The end of the idea of police as peace-keepers

Whether or not policing is abolished, as has been seriously proposed, a cherished concept of policing has probably taken a mortal hit.

The weeks since the nine minutes of a cop’s knee on George Floyd’s neck have made it much harder for anyone to seriously entertain the idea of policing as neutral peace-keeping. That’s the view of policing held by most white and financially comfortable people. Black and poor people, not so much.

With the spotlight as never before focussed on police racism and violence, some pretty radical reforms have been suggested and taken seriously. But beyond outlawing chokeholds for starters, or defunding, is .abolishing police altogether. In the world of cancel culture and tearing down monuments that’s one of the boldest proposals of all.

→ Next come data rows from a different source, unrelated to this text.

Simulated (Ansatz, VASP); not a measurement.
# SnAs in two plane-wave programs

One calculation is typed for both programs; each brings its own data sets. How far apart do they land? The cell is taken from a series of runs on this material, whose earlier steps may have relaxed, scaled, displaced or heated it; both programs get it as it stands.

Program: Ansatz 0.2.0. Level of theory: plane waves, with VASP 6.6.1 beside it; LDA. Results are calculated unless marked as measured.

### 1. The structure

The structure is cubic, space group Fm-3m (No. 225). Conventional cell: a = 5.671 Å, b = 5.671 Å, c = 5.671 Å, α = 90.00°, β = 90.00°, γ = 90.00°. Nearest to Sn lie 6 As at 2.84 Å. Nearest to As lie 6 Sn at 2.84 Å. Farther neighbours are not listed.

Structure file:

So far I haven’t seen any accounts of what exactly that would mean, how it would be possible to have a society without police. Aren’t police as basic a part of life and society as roads, or food, as government itself.? Isn’t maintaining law and order fundamental to any notion of a good society? Abolishing sounds like an anarchist fantasy.

It’s a shocking, and frightening idea—at least to those of us who have lived comfortably enough with policing. We don’t like it of course when we get a traffic ticket, and it’s upsetting to hear about police corruption in cities, but basically we are grateful for policing. In fact cop shows are some of our favorite TV, and on those shows we love it when a cop gets rough with a punk we know to be guilty. Who hasn’t gotten off on Dirty Harry style of policing? Perhaps not black people?

If it’s not clear what a society without policing might look like, what has become clear and widely publicized is the logic of abolishing: that policing as we know it is a product of an inherently unequal society in which the greatest inequality is found in racist legacy of slavery.

What has become clear to many is that policing is not neutral but rather is done in behalf of some against others. The concept of police as neutral peace-keepers is naïve, contradictory, and self-serving.

Think about it: if you were going to establish society that systematically produces haves and have-nots (of any color), one that in its earlier stages included slavery in its business model, one of the first things you’d need would be police to maintain stability in what would be an inherently unstable situation. To protect the haves from the have-nots. And indeed in news stories about the origins of modern policing (it’s always instructive to find out that what to us has always been didn’t always exist) we learn that one of the earliest forms of organized policing in the U.S. was slave patrols needed to catch runaway slaves. (If profiling is frowned upon now, it was the whole point then.)

And of course slave patrols were indeed, from the point of view of the slave-owners and the society based on slavery, in the peace-keeping business in that they were enforcing a legal slave system and making sure that the misery of millions of slaves didn’t upset the applecart.

.Police work looks to me like a very hard and scary job, often done in unfriendly streets at night. Ive always been glad to have someone else doing it. But what’s being questioned is whether it’s a job that anyone should have to do, or be doing. The hardness of the job is related to the dubious nature of it: frontline of the struggle between haves and have-nots in an inherently , systematically unequal society.

So here’s our post-George Floyd situation: knowing what we now know (or can know, ought to know) about the real role of the police, how can we not abolish policing as we know it as inherently contradictory and problematic? And yet we can’t imagine a world without it.

Is anything radically different from current policing consistent with a society and economy system society producing inherently unstable, systematic inequality? A true revolution in policing could only come with a currently unimaginable revolution in our inequality.

Footnote: “haves and have-nots” is pretty vague. It would be interesting to know what percent of our citizens are more afraid of than comforted by the police.